Connie Samaras,
"America Dreams"
(page 3 of 7)
II. Back to the Future
Figure 5 Connie Samaras
Buried Fifties Station
digital print
Courtesy of the artist
Since the mid 20th century, when the U.S. first began to seriously
squat the region, there have been three stations built at the South
Pole. The first, constructed by the military, was a series of modest
wooden structures not unlike those pictured in the 1951 film version of
The Thing, where aliens and humans duke it out at the North
Pole.[4]
Never removed, these buildings are now almost entirely iced over,
thus my image is an aerial photo of where the fifties station once
stood (see Figure 5). Built at the start of the
Cold War, the exposed vulnerability of these simple wooden modular units
personifies the theme of that era's Thing—"keep watching the
skies" for an externalized "threat" to a fictionally coherent American
"lower 48." Additionally, if one watches early film footage of
soldiers assembling these low-slung wooden kits (the walls often the
same height as the troops), the unassuming design for the (then) future
"space" colonization bears none of the markings of present day hyper
consumer economy. Instead, it harks back to the simple mail order
housing kits sold at the end of the 19th century by Montgomery Ward to
growing westward populations settling areas newly cleansed of indigenous
Americans.
Figure 6 Connie Samaras
Dome and Tunnels
digital print
Courtesy of the artist
The next station, perhaps the most iconic one, is the Buckminster
Fuller Dome built in the early 70s and now in the process of being
"decommissioned." Its interior set of red buildings have already been
removed (see Figure 6). In a sense, this edifice embodies
the legacies of contemporaneous social change movements, predominantly
Fuller's utopic (thus somewhat problematic) environmentalist vision for
the collective stewardship of spaceship earth ("we are all astronauts")—one
that emphasizes individual responsibility, the power and primacy
of design, humanist ideology, and technology as the force of ultimate
liberation.[5]
It's interesting to consider that the Dome was designed
and built during the height of political activism in the U.S., including
the development of separatist movements among women, queers and people
of color, as well a highly visible anti-war movement critical of U.S.

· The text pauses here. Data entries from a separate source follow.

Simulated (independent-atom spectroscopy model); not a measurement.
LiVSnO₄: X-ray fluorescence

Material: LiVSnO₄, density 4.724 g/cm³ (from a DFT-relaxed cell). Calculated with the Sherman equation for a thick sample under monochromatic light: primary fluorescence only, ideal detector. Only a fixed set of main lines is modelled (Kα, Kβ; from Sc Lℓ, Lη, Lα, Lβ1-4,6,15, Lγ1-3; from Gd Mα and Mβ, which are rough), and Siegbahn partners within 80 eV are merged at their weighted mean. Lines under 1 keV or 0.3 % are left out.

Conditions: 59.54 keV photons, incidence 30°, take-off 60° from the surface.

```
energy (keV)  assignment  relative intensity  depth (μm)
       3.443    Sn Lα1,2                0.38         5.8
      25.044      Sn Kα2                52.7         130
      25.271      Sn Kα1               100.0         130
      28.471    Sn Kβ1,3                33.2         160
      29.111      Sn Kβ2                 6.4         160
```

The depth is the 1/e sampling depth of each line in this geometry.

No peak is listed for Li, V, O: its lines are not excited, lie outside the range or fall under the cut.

imperialism and the then new war technologies like Napalm. The
humanistic aspects of Fuller's beliefs were, at the time, do doubt
comforting to those invested in the ongoing project of American
modernity, where the "good of mankind" and scientific rationality go
hand in hand and where the foundation of these ideas, masculinity and
whiteness, remain normalized. All this said, when compared to its
box-like, relatively enormous replacement, there was an undeniable magic
to being inside the Dome with its simultaneous layers of inside and out.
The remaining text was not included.